The scene at the Rana Plaza garment factory.

Although industry leaders expected a day of quiet prayers and remembrance in Dhaka, Bangladesh, on Sunday to mark the third anniversary of the collapse of the Rana Plaza factory, protests and demonstrations showed that the sting of memory and the depth of grieving still burned deeply among workers across the nation’s apparel industry.

Activists and garment workers protested outside the state graveyard, where hundreds of unidentified workers who died in the collapse are buried. The protesters called for justice and the death penalty for Sohel Rana, the owner of the eight-story building, who remains in police custody.

There also were protests at the site of Rana Plaza in Savar, a suburb of Dhaka, but the anger was mixed with tears and relatives holding photographs of the some of the 1,100 people who died in the tragedy.

Firefighters also joined the crowds, remembering their own role in the rescue of more than 2,500 survivors and the recovery of the bodies of the dead by cutting through metal and cement.

International representatives of governments and non-governmental organizations pledged their continuing support to the Bangladesh industry, again assuaging the fear that big brands and retailers would flee to other, cheaper and safer havens of production elsewhere in the world.

Speaking at a discussion on Saturday, U.S. Ambassador Marcia Stephens Bloom Bernicat reiterated her support. “The U.S. remains committed to working with Bangladesh to improve worker rights and safety. That commitment has never wavered; it will not. Bangladesh is a leader in the industry today. By fully enforcing safety standard and worker rights, it can remain in that leadership position and enhance itself in a highly competitive global industry today,” she said.

The discussion — organized by the Centre for Policy Dialogue, a think tank in Bangladesh at the BRAC Centre on the theme of “Post-Rana Plaza Monitoring: A Civil Society Initiative” — was also a forum for the exchange of ideas and questions to many of the top stakeholders. It was attended by garment workers as well as ministers, factory owners and activists, NGOs and representatives of global brands and retailers. The discussion took note of progress and accusations while also focusing on the concern of factory remediation and labor organization.
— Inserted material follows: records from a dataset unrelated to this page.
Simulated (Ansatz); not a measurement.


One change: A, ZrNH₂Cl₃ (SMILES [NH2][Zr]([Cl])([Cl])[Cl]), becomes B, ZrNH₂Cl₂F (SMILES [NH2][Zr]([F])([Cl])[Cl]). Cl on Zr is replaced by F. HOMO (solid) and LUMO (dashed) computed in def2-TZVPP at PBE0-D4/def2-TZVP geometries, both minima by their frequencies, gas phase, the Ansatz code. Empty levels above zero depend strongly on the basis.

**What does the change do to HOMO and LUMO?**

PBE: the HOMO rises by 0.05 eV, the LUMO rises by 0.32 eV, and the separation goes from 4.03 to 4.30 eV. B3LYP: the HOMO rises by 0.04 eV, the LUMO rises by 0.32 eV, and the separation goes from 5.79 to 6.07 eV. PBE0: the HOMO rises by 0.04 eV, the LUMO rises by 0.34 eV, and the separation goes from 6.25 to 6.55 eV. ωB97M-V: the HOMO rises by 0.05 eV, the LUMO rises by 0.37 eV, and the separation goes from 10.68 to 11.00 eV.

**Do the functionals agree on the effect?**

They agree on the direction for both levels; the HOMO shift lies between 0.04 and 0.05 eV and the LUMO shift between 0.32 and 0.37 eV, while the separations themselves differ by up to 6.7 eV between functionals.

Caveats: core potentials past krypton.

“Some of the challenges that we face in terms of remediation are of the shared factory spaces and rented factories,” Mikail Shipar, minister for labor and employment, said at the event. He also included “insufficient technical assistance and remediation financing and continuous monitoring of the remediation process” as key concerns.

Shipar referred to the key changes that the department of labor has made in the last three years — from wage issues to the hiring of inspectors, worker training and other continuing initiatives.

Nearly everyone agreed that safety in garment factories had come a long way after the inspections by the Bangladesh government and the two groups of global brands and retailers — the Alliance for Bangladesh Worker Safety and the Bangladesh Accord on Fire and Building Safety.

Dr. Khondaker Golam Moazzem, additional research director at CPD, presented a paper analyzing and summarizing the situation, noting the 3,632 factories that had been inspected by both the global and the national initiatives. He said that 39 factories had been closed so far, 42 factories were partially closed and the accord and the alliance had suspended 100 factories. He added that there was better progress in case of electrical problems, a 37 percent improvement, followed by fire at 24 percent and building-safety related, 11 percent.